History Of Phosphate Mining In Florida Fraught With Peril – by Steve Newborn (WUSF Public Media – June 16, 2021)

https://wusfnews.wusf.usf.edu/

In our ongoing series on phosphate mines, WUSF reports on the long, tangled history of Florida’s phosphate mines and the environment.

At the construction entrance to the Piney Point phosphate plant – off Buckeye Road in northern Manatee County, just south of the Hillsborough County line – the smell of phosphate and gypsum hangs heavy in the air.

A bulldozer is busy pushing sand into a hole from which more than 200 million gallons of tainted water flowed into Tampa Bay. This isn’t the first time this has happened. Accidents like this fill the history books in Florida, including two here at this very site.

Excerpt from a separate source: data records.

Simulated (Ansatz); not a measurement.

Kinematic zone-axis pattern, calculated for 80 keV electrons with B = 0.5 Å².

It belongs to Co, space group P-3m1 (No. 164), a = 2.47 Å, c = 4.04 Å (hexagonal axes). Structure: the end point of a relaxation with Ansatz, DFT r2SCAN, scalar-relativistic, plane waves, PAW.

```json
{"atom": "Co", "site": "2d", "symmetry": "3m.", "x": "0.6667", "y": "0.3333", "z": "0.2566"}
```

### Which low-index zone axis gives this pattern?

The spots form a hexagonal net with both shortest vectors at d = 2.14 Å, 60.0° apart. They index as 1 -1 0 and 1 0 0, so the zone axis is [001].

Manatee County Administrator Scott Hopes became the face of that disaster in late March. “We’re down to about 340 million gallons that could breach in totality in a period of minutes, and the models for less than an hour are as high as a 20-foot wall of water,” he said during a news conference, when 300 families were evacuated for several days when it looked like a breach in the gypstack was “imminent.”

Long before Piney Point, phosphate processing plants in the greater Tampa Bay region have caused some of Florida’s worst environmental disasters. Accidents like these fill the history books in Florida.